In this case Congress’s intention was particularly clear, legal experts said.

“Congress amended one provision of a 2,000 page law and did not touch the rest of the law so it is implausible to believe that Congress intended the rest of the law not to exist,” said Abbe R. Gluck, a health law expert at Yale Law School.

Judge O’ Connor also cited congressional intent, focusing on language from the 2010 law, which underscored the significance of the individual mandate to the entire act. But he largely ignored the 2017 congressional action. In essence, legal scholars said, he looked to one congressional view and not the more recent one.

And in so doing, he opened the door for House Democrats to intervene in successive appeals. On Saturday aides to Representative Nancy Pelosi, who is expected to become the next speaker of the House, said she would move quickly to notify the Trump administration that House Democrats intended to step in to defend the law in the case.

As the legal showdown plays out, efforts to protect the A.C.A. are also underway in the courts. Earlier this year the state attorney general of Maryland sued the Trump administration for attempting to gut the act. The case is pending.

Nicholas Bagley, a health law expert at the University of Michigan, suggested that Judge O’Connor may not yet be done with the case. In a series of tweets on Saturday, Mr. Bagley noted that the judge had not yet addressed a handful of central issues in the suit, nor had he issued a final ruling indicating whether the act should fall immediately. Judge O’Connor could indeed hold onto the case before an appellate court takes it up.

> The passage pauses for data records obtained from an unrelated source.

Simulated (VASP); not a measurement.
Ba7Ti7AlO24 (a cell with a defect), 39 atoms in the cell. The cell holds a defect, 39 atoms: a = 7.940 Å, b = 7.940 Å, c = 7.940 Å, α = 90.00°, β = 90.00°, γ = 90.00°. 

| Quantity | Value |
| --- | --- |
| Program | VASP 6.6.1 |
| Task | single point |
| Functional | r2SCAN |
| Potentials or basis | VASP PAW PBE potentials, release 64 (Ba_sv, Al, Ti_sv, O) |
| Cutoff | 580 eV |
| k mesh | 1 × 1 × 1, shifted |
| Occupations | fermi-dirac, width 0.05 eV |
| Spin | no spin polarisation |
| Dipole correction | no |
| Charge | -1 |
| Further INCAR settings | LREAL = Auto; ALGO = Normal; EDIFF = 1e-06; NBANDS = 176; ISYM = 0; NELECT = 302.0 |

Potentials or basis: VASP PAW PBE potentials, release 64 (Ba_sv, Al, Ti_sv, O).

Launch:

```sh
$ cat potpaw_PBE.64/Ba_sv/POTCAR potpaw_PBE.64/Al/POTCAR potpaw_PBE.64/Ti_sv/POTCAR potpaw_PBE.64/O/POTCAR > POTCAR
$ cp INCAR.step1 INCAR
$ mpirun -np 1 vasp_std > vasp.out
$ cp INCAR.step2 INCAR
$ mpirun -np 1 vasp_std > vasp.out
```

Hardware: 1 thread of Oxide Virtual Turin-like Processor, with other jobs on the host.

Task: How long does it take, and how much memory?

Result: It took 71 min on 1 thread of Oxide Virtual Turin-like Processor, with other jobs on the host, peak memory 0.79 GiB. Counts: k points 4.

But if he lets the case move forward, a likely timeline, according to many legal experts, is that the case will be taken up by the United States Court of Appeals for the Fifth Circuit in New Orleans this spring. If the Fifth Circuit upholds Judge O’Connor’s decision, the Supreme Court is likely to agree to hear the case in its term that starts in October 2019, with a decision in 2020. If the Fifth Circuit overturns the judge’s ruling and upholds the law, there is a good chance the Supreme Court would decline to even take the case, legal scholars said.